You are using an outdated browser.
Please upgrade your browser
and improve your visit to our site.
Skip Navigation

Obama, Bush, And The Deficit

Former Bush administration economic adviser Keith Hennessey argues that it's unfair for President Obama to accuse the previous administration of presiding over "a decade of spiraling deficits":

I want to focus on that last phrase:  a decade of spiraling deficits.
The best way to compare deficits over time is as a share of the economy.  This first graph shows budget deficits during President Bush’s tenure.  On this graph deficits are positive, so up is bad.  The dotted green line shows the average deficit since 1970 for comparison (2.6% of GDP).
This graph does not show “a decade of spiraling deficits.”  It instead shows eight years of deficits averaging 2.0 percent of GDP, followed by a horrible ninth year as the markets collapsed and the economy plunged into recession.  (Budget wonks who want to understand why I think we should look at nine years for a Presidency rather than eight can read this.)  Even 2008’s bigger deficit than 2007 can be mostly explained by a revenue decline as the economy slipped into recession pre-crash.  Before the crash of late 2008 President Bush’s budget deficits were 0.6 percentage points smaller than the historic average.  Deficits did not “spiral” during the Bush presidency or the decade.  The bumped around the historic average, then spiked up in the last year.

It's true that it's not literally accurate for Obama to accuse the Bush administration of presiding over a decade of spiraling deficits. The Bush deficit rose, then fell a bit at the peak of the economic cycle, and then shot upward once again as the economy crashed. Likewise, it would be unfair to describe Kirstie Alley as having her weight spiral upwards, when it fact it has risen asymptotically upward. Hennessey has a point here. A tiny, tiny point, but a point nonetheless.
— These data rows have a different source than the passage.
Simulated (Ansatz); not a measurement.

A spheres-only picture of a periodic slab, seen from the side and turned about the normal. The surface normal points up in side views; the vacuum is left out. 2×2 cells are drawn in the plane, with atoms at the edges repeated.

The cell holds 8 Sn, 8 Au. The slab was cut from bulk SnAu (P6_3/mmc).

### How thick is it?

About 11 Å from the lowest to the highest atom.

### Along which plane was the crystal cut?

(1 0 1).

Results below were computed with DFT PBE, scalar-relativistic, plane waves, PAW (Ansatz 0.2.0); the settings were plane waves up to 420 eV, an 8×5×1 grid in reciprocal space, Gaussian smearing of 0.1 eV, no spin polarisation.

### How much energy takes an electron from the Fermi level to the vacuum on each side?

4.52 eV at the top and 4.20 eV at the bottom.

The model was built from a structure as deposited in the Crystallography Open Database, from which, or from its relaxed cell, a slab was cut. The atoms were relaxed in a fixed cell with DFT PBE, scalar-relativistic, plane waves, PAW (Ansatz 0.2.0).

Where Hennessey goes badly wrong is in his attempt to defend the responsibility of Bush's fiscal policy. Hennessey argues that deficits under Bush were not that high until the end, when they got catastrophically high, but the high point was he fault of the economic crash rather than Bush's policies. The problem, of course, is that Bush inherited a very sound fiscal position. At the peak of the Clinton-era economic boom, the budget was running a surplus equal to 2.4% of GDP. At the height of the Bush-era economic cycle -- "boom" isn't really an accurate description -- the budget ran a deficit of 1.2% of GDP. Which is to say, Bush's policy of launching two wars, a series of major tax cuts, an expansion of defense and homeland security spending and a prescription drug benefit without any offsets whatsoever structurally increased the deficit by about 3.6%. (Note that this argument assumes that Bush bears zero blame for the economic crisis that concluded his presidency.)

Hennessey proceeds to castigate Obama for projecting budget deficits higher than those than ran under Bush:

Which exactly is the decade of spiraling deficits?  The last one, or the one we’re beginning now?
For comparison:
  • Bush average:  2.7% (including the 8.3% for FY 2009 when President Bush left office in January);

  • Obama average (projected for two terms spanning nine fiscal years):  6.35% ...

This graph shows a sharp projected decline as we recover from the crash/recession followed by a steady upward climb.  If President Obama’s budget is enacted as proposed, his smallest budget deficit will be bigger than the largest pre-crash Bush deficit.

This is absurd. First, Obama will have the first several years of his presidency burdened by the gravest economic crisis since the Depression -- a crisis that makes large deficits not only unavoidable but actually desirable. Second, Obama inherited a trillion dollar deficit. Hennessey is making a comparison devoid of the context of the situation a president inherited. Bush inherited a great situation and proceeded to make it terrible. Obama inherited a terrible situatuion and proposes to make it a little better.

You could argue that Obama should be doing more to improve the budget situation, though of course we will have to see if his deficit commission succeeds. But of course the status quo bias of the political system plus the unpopularity of spending cuts and tax hikes, makes it very hard to decrease the deficit. That's one reason why Bush's deficit-increasing policies were so pernicious. Had Bush never decreased taxes, it would be very easy for Obama to maintain Clinton-era tax rates. Given the fact of the Bush tax cuts, restoring Clinton-era tax rates would be extraordinarily difficult.

If you want to set the bar high enough, and ignore the political difficulties involved in reducing the deficit, you can make Obama's fiscal record look bad. That approach, which is the approach of most fiscal scolds, is uncharitable but at least coherent. To castigate Obama's fiscal responsibility while defending Bush's, on the other hand, is intellectually incoherent propaganda.